Charlie Watts was the rock in the Rolling Stones’ roll, the understated yet impeccably dressed and perpetually abashed drummer who had a bleacher seat to one of the greatest rock and roll shows on Earth. Watts died Tuesday, August 24, at the age of 80; a cause of death has not yet been announced, but he had been battling health issues recently, resulting in his stepping down from the Stones’ upcoming rescheduled 2021 tour dates. He’d never missed a show.

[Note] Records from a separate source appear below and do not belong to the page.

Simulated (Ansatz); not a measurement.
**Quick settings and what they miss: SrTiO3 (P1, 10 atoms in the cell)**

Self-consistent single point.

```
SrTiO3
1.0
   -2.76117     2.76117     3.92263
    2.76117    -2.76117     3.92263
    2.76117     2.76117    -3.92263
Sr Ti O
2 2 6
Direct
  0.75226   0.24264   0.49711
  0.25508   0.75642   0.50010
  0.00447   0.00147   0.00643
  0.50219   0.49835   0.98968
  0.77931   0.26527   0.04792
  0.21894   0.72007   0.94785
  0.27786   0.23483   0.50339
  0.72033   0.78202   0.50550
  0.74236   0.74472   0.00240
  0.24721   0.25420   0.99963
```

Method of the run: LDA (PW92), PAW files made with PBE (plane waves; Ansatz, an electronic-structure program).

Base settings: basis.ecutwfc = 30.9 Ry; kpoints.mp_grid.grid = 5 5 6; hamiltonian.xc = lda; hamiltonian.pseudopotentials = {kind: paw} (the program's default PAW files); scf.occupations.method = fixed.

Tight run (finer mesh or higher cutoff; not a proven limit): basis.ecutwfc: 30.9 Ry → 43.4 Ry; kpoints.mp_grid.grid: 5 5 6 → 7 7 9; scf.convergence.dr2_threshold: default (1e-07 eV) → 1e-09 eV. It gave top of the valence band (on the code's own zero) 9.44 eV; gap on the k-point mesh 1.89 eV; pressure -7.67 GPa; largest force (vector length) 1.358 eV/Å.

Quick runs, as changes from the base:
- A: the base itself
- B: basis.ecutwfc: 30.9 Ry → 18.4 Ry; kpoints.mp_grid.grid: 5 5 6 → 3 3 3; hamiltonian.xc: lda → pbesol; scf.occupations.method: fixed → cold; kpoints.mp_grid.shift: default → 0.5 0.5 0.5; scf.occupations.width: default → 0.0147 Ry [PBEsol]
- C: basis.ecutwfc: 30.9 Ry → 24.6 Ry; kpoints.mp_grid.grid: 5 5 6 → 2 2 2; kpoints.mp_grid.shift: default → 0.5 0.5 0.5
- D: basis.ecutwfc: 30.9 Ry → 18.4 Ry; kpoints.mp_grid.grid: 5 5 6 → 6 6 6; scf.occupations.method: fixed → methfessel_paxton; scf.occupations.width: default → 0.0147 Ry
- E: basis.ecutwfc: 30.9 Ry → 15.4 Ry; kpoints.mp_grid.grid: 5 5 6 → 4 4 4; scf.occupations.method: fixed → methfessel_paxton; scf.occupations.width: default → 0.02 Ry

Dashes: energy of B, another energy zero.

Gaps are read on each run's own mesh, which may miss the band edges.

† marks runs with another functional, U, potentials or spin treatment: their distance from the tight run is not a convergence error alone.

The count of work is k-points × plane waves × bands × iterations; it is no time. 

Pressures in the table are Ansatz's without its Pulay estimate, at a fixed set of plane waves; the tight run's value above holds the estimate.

Watts was born in London in 1941. He was an avid jazz fan from a very early age, and had a specific adoration of Charlie Parker. After a short stint playing in various blues bands (most notably Alexis Korner’s Blues Incorporated) he joined the Rolling Stones in 1963, and they haven’t played a gig without him since. Watts was conspicuously absent from the headlines that his fellow bandmates grabbed early and often in the 60’s, especially when it came to the consumption of recreational drugs and also in the matter of rebelling against the establishment; Charlie was not arrested for peeing on a gas station wall, nor was he at Keith Richards’s Redlands country estate when the police raided it for suspicion of drugs, sending Keith and Mick to the slammer. While the other Stones consorted with movie stars, fashion models, “It” girls and other society darlings, Charlie quietly married his longtime love, the former Shirley Ann Shepherd, in 1964, and they have stayed together through the decades. While Mick, Keith, and Brian were dressing in paisley, Charlie favored Savile Row, and in 2006, Vanity Fair named him to their International Best Dressed List.

Watts continued to pursue his devotion to jazz through a series of non-Stones projects, like his illustrated children’s book High Flying Bird, about the life of Charlie Parker. He joined forces with the Stones’ longtime keyboardist and forever fifth Stone, Ian Stewart, in a jazz outfit called Rocket 88. In the 1980s, while the Stones were on hiatus, he put together a big band, the Charlie Watts Orchestra, and in the 1990s, formed the Charlie Watts Quintet, which focused on the jazz music he never stopped loving. Neither project ever played large venues but they were all projects he pursued seriously. The ‘80s were also the time that Watts finally fell into addiction, dabbling with heroin and alcohol. “‘You should do this when you’re older,’” he once recalled Keith Richards advising him. “Keith telling me this! But it stuck and I just stopped along with everything else.”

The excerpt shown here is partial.